10 Things Grand Finale Needs to Know About Daddy's Backpacking TripJohn Cave Osborne
Dear Grand Finale, I’m leaving your mom along with your brothers and sister tomorrow to go on a four-day, 52-mile backpacking trip. Many people don’t understand why I’d do such a thing, or, for that matter, why your mom would allow me to do it. And I certainly don’t want you to fall in that category.
Accordingly, here are 10 things I want you to know.
1. It’s a long-term deal: See, Grand Finale, a friend and I committed a while back to hike the entire Appalachian Trail in annual sections. All told, if we succeed, we won’t finish until we’re well into our 60s as the trail is over 2,200 miles. And though my friend and I made that commitment to each other, we really made it to ourselves. I can’t really quite explain why, but you’d understand if you were hiking alongside of me. Maybe one day, you’ll want to do just that.
2. It takes discipline and organization: Daddy’s about to trade his complicated yet comfortable life for a simple but arduous one. In so doing, every single thing I’ll need must fit into my backpack. Because of that, I have to be highly organized. To get that tight, much discipline is required.
3. It’s a faith thing: You know what’s funny? Each and every year before I go, I have a hard time sleeping for a couple of nights prior to my departure. I think it has something to do with the unknown. It’s hard to predict what each trip will be like. But, you know what I’ve learned? We don’t really know what’s going to happen in the real world, either, we just think we do. A false comfort, indeed. No such false comfort out in the woods. Still, each year, all my anxiety disappears as soon as I take my initial step. Like most anything, Grand Finale, the leap is always the biggest hurdle. But with faith, even that is something which can be overcome.

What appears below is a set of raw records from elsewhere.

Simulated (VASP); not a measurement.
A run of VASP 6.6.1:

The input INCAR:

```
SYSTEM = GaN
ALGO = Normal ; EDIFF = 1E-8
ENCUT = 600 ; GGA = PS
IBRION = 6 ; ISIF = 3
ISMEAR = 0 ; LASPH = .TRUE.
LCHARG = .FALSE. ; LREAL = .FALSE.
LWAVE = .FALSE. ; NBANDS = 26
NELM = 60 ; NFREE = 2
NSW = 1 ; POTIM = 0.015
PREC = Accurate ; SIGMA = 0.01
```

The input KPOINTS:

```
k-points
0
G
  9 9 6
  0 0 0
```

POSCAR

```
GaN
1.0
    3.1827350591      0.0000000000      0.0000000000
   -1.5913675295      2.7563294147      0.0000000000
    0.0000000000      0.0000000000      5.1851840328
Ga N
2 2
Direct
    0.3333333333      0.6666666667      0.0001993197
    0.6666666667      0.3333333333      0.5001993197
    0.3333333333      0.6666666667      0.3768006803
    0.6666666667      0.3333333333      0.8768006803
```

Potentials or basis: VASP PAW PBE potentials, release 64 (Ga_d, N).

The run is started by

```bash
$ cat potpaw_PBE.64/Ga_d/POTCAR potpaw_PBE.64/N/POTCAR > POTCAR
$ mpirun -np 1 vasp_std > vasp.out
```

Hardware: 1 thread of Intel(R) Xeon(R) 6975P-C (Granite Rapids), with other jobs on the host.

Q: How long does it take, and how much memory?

4. The joy: Whenever you spend several consecutive days outside, you’re in for quite a treat. For as you ascent 3,000-foot gains, the views are often as incredible as they are indescribable. Such sights are accompanied by a joy that’s borderline miraculous.
5. The struggle: But there are also great difficulties as well. Whenever you decide to brave the elements and rely upon only that which you can carry upon your back as you traverse difficult terrain, there will often bring situations which can bring you to your knees. I’m not ashamed to tell you that I’ve cried more than once while on these challenging journeys. Sometimes I’m not even sure the reason for my tears, other than the fact that it’s just plain hard.
6. Mental fortitude: It’s for that reason that one must develop a certain degree of mental fortitude when backpacking. And in those moments when the challenge seems to be more than I bargained for, I have to remind myself that virtually anything is possible. It’s remarkable how much better I do when my mind is right.
7. Physical strength: But the mental fortitude would not amount to a hill of beans if my body weren’t ready for the trail. So each year, I make certain that it’s just that. Which is why it’s imperative I maintain a high level of fitness.
8. Youth: If the price of admission to go on these trips is both mental and physical strength, then the payoff is the youth these sojourns bring me. They instill in me a certain bravado that’s hard for me to articulate. But it has to do with refusing to grow old in the manner in which many seem content to do. I want to always possess such youth. Even when I’m old.
9. It’s a God thing: When you’re outside for four straight days trekking up and down paths which carve their way through the mountains, you’re often left to do little more than reflect. It’s somewhere in all of those reflections where God exists. I speak to him regularly at home. But in the woods, our conversations can go on for hours.
10. The metaphor: The previous nine points bring me to my tenth—the true reason I do this trip every year son. The commitment I made in trying to hike the entire Appalachian Trail is a wonderful metaphor for commitments in general. And that’s why I go. To honor all the commitments in my life. Including the one I’m making to you.
For that commitment is also a long-term deal, one which will require tremendous discipline and organization. Just like I’m anxious to begin my hike tomorrow, I’m also anxious for your arrival. Like the trail, you can bet that you’re imminent birth has caused me more than a few sleepless nights as I toss and turn in anticipation for the beginning of our journey together. I have faith that it will go well.
Just like I have faith that we’ll experience unspeakable joy together. Yet I also know that there will be many difficult times, some of which will likely reduce us both to tears. Which is okay. It’s more than okay. Because I promise to do everything in my power to develop the mental fortitude to help us navigate the tough times.
And I promise that I’ll always try to stay in good shape. I’ll be nearly 60 when you graduate from high school, but I plan on being the youngest 60-year-old you know, if for no other reason than because we have a lot of living to do together. And I intend on being young enough to enjoy every single bit of it.
The trail is, indeed, a God thing, and so, too, is your conception. And believe me when I tell you that I plan on thanking Him time and time again in the four days to come for the gift he’s given us in you.
Each year, I fight many battles on the trail, but they’re typically waged by me—whether I’m questioning my endurance, challenging my perseverance, or pushing my resolve to the absolute limit. Those battles motivate my body to keep moving through the last two miles of a long day. Those battles motivate my mind to ignore the burn in my thighs as I ascend the final 1,500 feet which separate me from my destination.
This year, I’ll have an extra incentive. For this year, I’ll know that each successive step I take will bring me one step closer to you.
I love you, Grand Finale. You be good while I’m gone, you hear?